Sunday, October 27, 2013

Event projections

In my first two posts on event sourcing, I implemented an event sourced aggregate from scratch. After being able to have an aggregate record and play events, I looked at persisting them in an event store. Logically, the next question is: how do I query my aggregates, how do I get my state out?

In traditional systems, write and read models are not separated, they are one and the same. Event sourced systems on the other hand have a write model - event streams, and a separate read model. The read model is built from events committed to the write model; events are projected into one or more read models.


An interface for a projection could look like this.
public interface IProjection {
    void Handle(EventStream eventStream);                     
}  
A projection takes in an event stream, and projects it to some read model.

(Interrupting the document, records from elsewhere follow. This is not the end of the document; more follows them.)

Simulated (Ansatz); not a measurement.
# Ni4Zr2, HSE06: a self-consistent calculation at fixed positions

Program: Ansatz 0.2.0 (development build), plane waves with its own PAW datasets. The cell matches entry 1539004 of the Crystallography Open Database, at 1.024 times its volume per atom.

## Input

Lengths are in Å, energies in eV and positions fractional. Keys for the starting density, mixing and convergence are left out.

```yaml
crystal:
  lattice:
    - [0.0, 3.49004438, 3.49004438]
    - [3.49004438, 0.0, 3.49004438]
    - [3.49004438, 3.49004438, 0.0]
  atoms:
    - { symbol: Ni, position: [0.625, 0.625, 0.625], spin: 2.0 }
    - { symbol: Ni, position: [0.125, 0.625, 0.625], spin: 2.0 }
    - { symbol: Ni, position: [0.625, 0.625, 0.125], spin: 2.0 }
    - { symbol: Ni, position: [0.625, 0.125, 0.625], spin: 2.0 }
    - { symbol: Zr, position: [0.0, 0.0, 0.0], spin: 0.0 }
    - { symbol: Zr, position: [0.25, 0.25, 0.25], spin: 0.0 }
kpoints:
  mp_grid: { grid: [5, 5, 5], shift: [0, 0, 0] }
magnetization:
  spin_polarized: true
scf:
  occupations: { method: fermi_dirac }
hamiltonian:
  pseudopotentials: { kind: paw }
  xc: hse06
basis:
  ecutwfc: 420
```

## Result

A read model can be anything; a cache, a document store, a key value store, a relational database, a file, or even some evil global state.
public class EvilStatisticsReadModel {
    public static int WithdrawalAmountExceededCount { get; set; }

    public static int AmountDepositedCount { get; set; }
}
In this model, we want to maintain statistics of events that happened. For that to happen, we need to define a projection of our event stream.
public class ProjectionsToEvilStaticsReadModel : IProjection {
    public void Handle(EventStream eventStream) {
        foreach (var @event in eventStream)
            When((dynamic)@event);
    }

    public void When(WithdrawalAmountExceeded @event) {
        EvilStatisticsReadModel.WithdrawalAmountExceededCount++;
    }

    public void When(AmountDeposited @event) {
        EvilStatisticsReadModel.AmountDepositedCount++;
    }    
}
If we now let this projection handle an event stream, our read model will be kept up-to-date.
[TestMethod]
public void ReadModelIsKeptUpToDateWhileProjectingTheEventStream() {
    var events = new List<IEvent>() {
        new WithdrawalAmountExceeded(new Amount(3000)),
        new AmountDeposited(new Amount(300)),
        new AmountDeposited(new Amount(500)),
        new AmountWithdrawn(new Amount(100))
    };
    var stream = new EventStream(events);

    new ProjectionsToEvilStaticsReadModel().Handle(stream);

    Assert.AreEqual(1, EvilStatisticsReadModel.WithdrawalAmountExceededCount);
    Assert.AreEqual(2, EvilStatisticsReadModel.AmountDepositedCount);    
}
One could argue that all of this is too much - not worth the effort. Where you first just persisted the structure of an aggregate, and could query that same structure, you now first have to persist events for then to write projections that maintain separate read models that can be queried.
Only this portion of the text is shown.